In my order of February 4, 2016, I denied the DOC’s motion to dismiss for claim preclusion and untimeliness. After further consideration, I find that my decision on the timeliness issue was incorrect. It is on that ground only that I reverse my previous findings.

Under Plaintiffs Title VII claim, she was required to file with the EEOC no later than 300 days after the alleged unlawful employment practice occurred. 42 U.S.C. § 2000e-5(e)(l). She could then bring suit in this Court within ninety days of receiving notice and authorization from the EEOC. Id. § 2000e-5(f)(l). Before filing with the EEOC, she had to file with the MCAD—also a prerequisite to bringing her state-law claim—which has a 300-day limitations period for administrative filings. Mass. Gen. Laws ch. 151B, § 5. Additionally, under state law there is a three-year limitations period for filing civil actions based on state-law discrimination claims. Id. § 9.

It is undisputed that the most recent date of adverse employment action was August 11, 2005, when Plaintiff was terminated. She did not file with the MCAD until January 20, 2010—and the EEOC sometime after that—which was well after the expiration of the 300-day limitations periods under both state and federal law. The explanation for this is that she did not have any reason to suspect gender discrimination until she talked to her male former-colleague in January of 2010. In my initial order, I relied on the fact that neither the MCAD nor the EEOC dismissed Plaintiffs claims for untimeliness, and that Plaintiff brought her suit in this Court within ninety days of receiving a right-to-sue letter from the EEOC. I am, however, empowered to make an independent finding on timeliness, and I am not bound by the agencies’ findings in this regard.1 See Goldman v. Sears, Roebuck & Co., 607 F.2d 1014, 1017 (1st Cir.1979) (“the courts have generally made an independent review of the timeliness of the agency filing.”).

The DOC brings my attention to a First Circuit decision, Morris v. Gov’t Dev. Bank of Puerto Rico, 27 F.3d 746 (1st *69Cir.1994), which is dispositive of the timeliness issue with regard to Plaintiffs federal claim. In Morris, the plaintiff was a government employee who was suspended, allegedly on the basis of his race and political beliefs. He brought a discrimination claim under 42 U.S.C. § 1983. Although this was not a Title VII case, the court addressed the issue of when an employment discrimination claim accrues. The court rejected the plaintiffs contention that “his cause of action existed in what amounts to a state of suspended animation until he became aware of the racial and political motives behind the adverse employment decision.” Id. at 749-50. Instead, the court held that, in employment discrimination cases, the statute of limitations begins to run from the date of the adverse employment action, regardless of whether the employee had reason to know of any discriminatory animus at that time. Id. at 750; see also Svensson v. Putnam Investments LLC, 558 F.Supp.2d 136, 140 (D.Mass.2008) (“In an employment discrimination case under federal law, the limitations period begins to run when the claimant learns of the adverse employment action, not when a plaintiff learns of the improper motives.”). Thus, I am constrained to find that Plaintiffs Title VII claim is time-barred, because she filed her complaint with the EEOC more than 300 days after she was terminated.

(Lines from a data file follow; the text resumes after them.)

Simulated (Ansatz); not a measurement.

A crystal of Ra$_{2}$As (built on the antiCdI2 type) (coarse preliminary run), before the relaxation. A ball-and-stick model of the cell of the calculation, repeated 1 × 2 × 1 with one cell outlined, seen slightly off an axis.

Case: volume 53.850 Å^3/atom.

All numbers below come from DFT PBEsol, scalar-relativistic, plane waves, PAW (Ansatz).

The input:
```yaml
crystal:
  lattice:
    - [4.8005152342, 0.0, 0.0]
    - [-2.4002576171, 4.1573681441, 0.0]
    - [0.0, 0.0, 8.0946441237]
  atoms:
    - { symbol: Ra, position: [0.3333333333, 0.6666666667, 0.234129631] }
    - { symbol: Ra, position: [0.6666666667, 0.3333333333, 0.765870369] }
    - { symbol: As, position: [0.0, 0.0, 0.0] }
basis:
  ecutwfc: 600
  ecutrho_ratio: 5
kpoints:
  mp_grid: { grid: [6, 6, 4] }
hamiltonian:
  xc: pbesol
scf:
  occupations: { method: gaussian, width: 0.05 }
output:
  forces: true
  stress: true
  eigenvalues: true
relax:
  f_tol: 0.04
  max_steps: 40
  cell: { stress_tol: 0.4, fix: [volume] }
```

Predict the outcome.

With regard to Plaintiffs state-law discrimination claim, the analysis is somewhat different, but the claim is also time-barred. Under state law, “pursuant to the so-called ‘discovery rule,’ the statute of limitations for a particular cause of action does not begin to run until the plaintiff knows, or should have known, that she has been harmed by the defendant’s conduct.” Silvestris v. Tantasqua Reg’l Sch. Dist., 446 Mass. 756, 847 N.E.2d 328, 336 (2006). As applied to actions for employment discrimination, this means that the cause of action does not accrue until the plaintiff should reasonably have been aware that the adverse employment action was discriminatory. Id.; Wheatley v. American Tel. & Tel. Co., 418 Mass. 394, 636 N.E.2d 265, 268 (1994); see Svensson, 558 F.Supp.2d at 140.2

However, under state law there is also a three-year limitations period for filing civil actions based on state-law discrimination claims. Mass. Gen. Laws ch. 151B, § 9. Here, Plaintiff learned of the potential discrimination in January of 2010, but she did not file her complaint with this Court until August of 2014, which was four and a half years later. Therefore, it was not timely. I am aware that the MCAD did not issue its lack-of-probable-cause finding until November of 2013, which was after the expiration of the three-year limitations period for filing a civil suit, and that Plaintiff did not receive her right-to-sue letter from the EEOC until the spring of 2014. But, the statute of limitations for filing civil claims under state law runs separately from the MCAD’s and EEOC’s review processes.

Thus, upon reconsideration, I erred in my initial decision by accepting Plaintiffs claims as timely. Based on the facts alleged in Plaintiffs complaint, it is understandable that she waited until 2010 to initiate the administrative process and until 2014 to file suit. As she alleges, she did *70not have a reason to know, prior to 2010, that her termination may have been motivated by discriminatory animus. Moreover, she no doubt thought it prudent to wait until the conclusion of the MCAD proceedings before bringing a lawsuit, and she needed the EEOC letter before she could assert her federal claim. Unfortunately, I am bound by the timing requirements of the admittedly convoluted administrative schemes, as well as by the case law of this Circuit, I must find that Plaintiffs claims are time-barred under state and federal law.

For these reason, the DOC’s motion for reconsideration (Docket No. 22) is granted and the DOC’s motion to dismiss (Docket No. 14) is granted. Plaintiffs complaint is hereby dismissed.

SO ORDERED.

. The MCAD acknowledged the timeliness question but did not decide the issue, choosing instead to make its findings on the assumption that Plaintiff’s compliant was timely. The EEOC adopted the MCAD’s conclusions and did not make any independent findings.

. The DOC appears to contend that state and federal law are identical in their absence of a discovery rale for employment discrimination cases, citing to Everett v. 357 Corp., 453 Mass. 585, 904 N.E.2d 733, 751 (2009), and Ocean Spray Cranberries, Inc. v. Massachusetts Comm’n Against Discrimination, 441 Mass. 632, 808 N.E.2d 257, 265 (2004). However, those cases dealt with the continuing-violations doctrine, not the discovery rale. The continuing-violations doctrine is not at issue in this case.